Two or three years ago if you were a teenager riding a laid-back cruiser bike, you would likely be a target for ridicule. Unless you rode a traditional BMX or mountain bike, you just weren’t cool.
Then along came television shows such as “Monster Garage” and “American Chopper,” which popularized custom chopper motorcycles, and on the heels of that followed a mini-revolution in the bike industry.
Flip through most manufacturers’ 2005 catalogues and near the back of them, usually under the “specialty bikes” heading, you’ll find some variation of the pedal-powered chopper bike.
Kona has the BikeHotRod. Giant has the Stiletto. Norco has the NNC Chopper. Now it seems you’re not cool if you’re not selling a chopper bike. Giant’s Stiletto, which was first shown at Expocycle and Interbike last fall, has been a magnet for customers.
“At the consumer show in B.C., we had the Stiletto out there with all of our composite bikes and a downhill bike, and the first thing everyone wanted to sit on was the Stiletto,” said Giant’s marketing director Wayne Bleakley. “It’s a pop-culture thing, so it appeals to more people than just those in the bicycle industry.”
Though Giant considers the Stiletto to be a fad-driven product with likely a fairly short lifespan, Bleakley said sales have been higher than expected.

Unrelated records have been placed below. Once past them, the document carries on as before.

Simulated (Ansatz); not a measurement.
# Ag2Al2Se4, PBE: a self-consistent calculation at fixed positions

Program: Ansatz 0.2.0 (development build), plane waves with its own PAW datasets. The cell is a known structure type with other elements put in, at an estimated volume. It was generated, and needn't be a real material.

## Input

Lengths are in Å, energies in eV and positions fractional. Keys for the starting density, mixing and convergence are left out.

“The response was huge. It was three to four times higher than our projections,” he said. “It’s a niche product and it’s definitely driven by all the stuff on TV.”
The chopper phenomenon also isn’t limited to just higher-priced specialty bike shop lines. The Schwinn Stingray first became popular in the U.S., but Canadian Tire starting selling the $249 youth bike across Canada.
“We knew it was already doing well in the States so it was taking off. We thought it would be a great thing to try and it was a good call,” said Irene Chiu, the bicycles category analyst for Canadian Tire, which is the exclusive retailer for the Schwinn Stingray in Canada.
The bike is co-branded between Schwinn and Orange County Choppers, making it a hot seller since it first arrived at Canadian Tire stores across the country just before Christmas. “That’s a huge selling feature because all of the other ones in other stores aren’t co-branded,” Chiu said. “So far sales have been pretty good. It seems to be a good novelty item.”
But the concept behind the chopper phenomenon really started with cruisers “” bicycles designed as comfortable alternatives to road or mountain bikes. Typically designed with sweeping handlebars and a far more upright riding position, cruisers take their cues from the old beachcomber bikes of years past. They open up a big new market for bike companies.
Electra Bicycles is the biggest player in the beach cruiser game. The California-based company, which is in its 12th year, is focused solely on cruiser bikes.
Electra started making its style of bikes long before it was a popular fad, and has clearly become the benchmark that other mainstream companies measure themselves against. Still, Electra doesn’t mind the copycats out there.
“It actually confirms what we’ve been doing for 12 years. It’s sort of affirmation that there are a lot of people who aren’t into full-suspension bikes,” said Barbara Mizuno, the director of marketing for Electra.
In Canada, Revolution Sport Supplies out of Calgary first imported the Electra line in 1997, but with limited success. However, with the cruiser boom in the last couple of years, Revolution’s Andrew Gomez picked them up again in 2003 and the demand is huge.
“It’s been unbelievable. In 1997, it was a struggle to sell 300 a year, but now our projections for 2005 are almost 10 times that,” said Gomez. “Electra has really been driving cruiser sails in the U.S. and the momentum has trickled north.”
Giant has just brought its lines of beach cruiser bikes north of the border for 2005 and, like the Stiletto, the response has been better than expected.
“We’ve always been strong in that category, but this is the first year we’ve brought the beach cruiser-style of bike into Canada and it has done quite well too,” said Bleakley. “I think it’s a limited market and there are a lot of people in the game now with these bikes.”
One company that doesn’t have a chopper or cruiser bike in its 2005 line-up is Specialized. Marketing director Dave Pecuch said the company is weighing the business sense of adding a cruiser to its line-up in 2006. A few years back, in 1996, Specialized sold a bike called the Shark Cruiser, which had a built-in bottle opener.
“There’s a possibility that we might have something like that, but you have to look at how much it would cost to develop it and how many you would be able to sell,” he said. “I can’t see selling a ton of these things because it’s more of a novelty item.”